Senior Managers and Certification Regime (SMCR) – Implemented Dec 2019
The Senior Managers and Certification Regime (SMCR) replaced the previous UK approved Persons Regime (APR) in order to place more emphasis and focus on senior managers and their individual responsibility. SMCR aims to reduce harm to consumers and strengthen market integrity by making not only senior managers but also other key individuals more accountable for their conduct and competence.
- Accountability – roles and responsibility are clearly understood and staff are aware of determining accountability in a particular scenario
- Understanding – All staff understand the SMCR and how it affects them
- Sustainability – New employees understand and maintain the requirements of the SMCR
- Alignment – The SMCR lines up with business objectives
- Governance – Necessary actions are carried out appropriately at the right level and issues must be addressed, assessed and resolved accordingly
The SMCR was initially in force for banks, building societies, credit unions and PRA- designated investment firms (relevant Authorised Persons) since March 2016. This has now been extended to cover all FCA solo-regulated services firms since 9 December 2019. In 2023 it is likely to be extended into the Payment Services World, we estimate September 2023.
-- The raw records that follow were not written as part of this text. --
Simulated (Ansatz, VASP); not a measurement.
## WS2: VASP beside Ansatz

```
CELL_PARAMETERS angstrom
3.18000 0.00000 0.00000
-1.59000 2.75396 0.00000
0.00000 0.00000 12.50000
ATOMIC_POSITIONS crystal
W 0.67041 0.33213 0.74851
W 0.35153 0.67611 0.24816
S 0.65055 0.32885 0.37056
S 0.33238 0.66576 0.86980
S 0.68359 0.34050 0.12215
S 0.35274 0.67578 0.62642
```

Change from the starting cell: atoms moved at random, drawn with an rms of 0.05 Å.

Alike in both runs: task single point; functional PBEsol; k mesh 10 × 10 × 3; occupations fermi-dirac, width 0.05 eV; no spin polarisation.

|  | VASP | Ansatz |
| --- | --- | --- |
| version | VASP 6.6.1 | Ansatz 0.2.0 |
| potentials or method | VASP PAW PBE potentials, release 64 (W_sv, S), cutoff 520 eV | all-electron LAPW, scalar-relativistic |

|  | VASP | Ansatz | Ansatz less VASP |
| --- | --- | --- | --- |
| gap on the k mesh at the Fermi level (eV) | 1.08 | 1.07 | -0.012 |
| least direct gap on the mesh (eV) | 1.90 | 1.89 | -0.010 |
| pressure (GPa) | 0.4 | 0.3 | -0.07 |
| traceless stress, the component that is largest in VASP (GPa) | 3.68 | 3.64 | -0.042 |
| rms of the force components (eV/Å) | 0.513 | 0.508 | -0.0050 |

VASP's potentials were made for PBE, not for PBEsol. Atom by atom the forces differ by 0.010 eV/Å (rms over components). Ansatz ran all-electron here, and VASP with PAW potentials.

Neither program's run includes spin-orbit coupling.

Under the SMCR FCA approval is required for the most senior people (‘senior managers’) performing key roles (‘senior management functions’) before starting their roles. Statements of responsibilities must be provided to every senior manager which outlines their responsibilities and what they are accountable for. Firms will be required to certify at least on an annual basis that individuals in “significant harm functions” (“Certified Persons”) are fit and proper.
How it can impact you?
The SMCR will affect the most senior management, with board members (or equivalent) and those who have significant influence, ability to cause significant harm or fall within the certification regime requirements. The FCA has made it clear that it sees the conduct rules regime as a critical change, designed to drive change in culture within firms.
Firms have a duty of responsibility to ensure that they implement these changes to avoid breaches. The SMCR will require firms to take the necessary steps to comply with the new regulation.
Firms will need to put time into designing systems and processes (including effective training) to implement all 3 aspects of the regime. An assessment will need to be conducted to consider whether it is necessary to make changes to your structure to align with SMCR. Furthermore, the SMCR will affect every aspect of dealing with people within the firm.
Who is affected?
Senior Managers approved by a regulator are affected the most. Responsibilities for running the firm must be allocated and made aware of to everyone in the firm. Managers must comply with “duty of responsibility” (FCA, PS18/16). Senior Management functions (SMF) will replace Significant Influence Functions.
Other non-executive directors
Non-executives who are not senior but must be fit and proper are also affected by the SMCR and therefore are expected to follow FCA’s requirements of the regime.
Certification Regime Staff
It is the firms responsibility to annually review the fitness and propriety of staff (no longer approved by regulator) however SMRC regime still applies.
Conduct Rules Staff
Enforceable conduct rules – at risk of regulatory fines.
Small number of employees not covered by conduct rules. (least affected by the SMRC regime).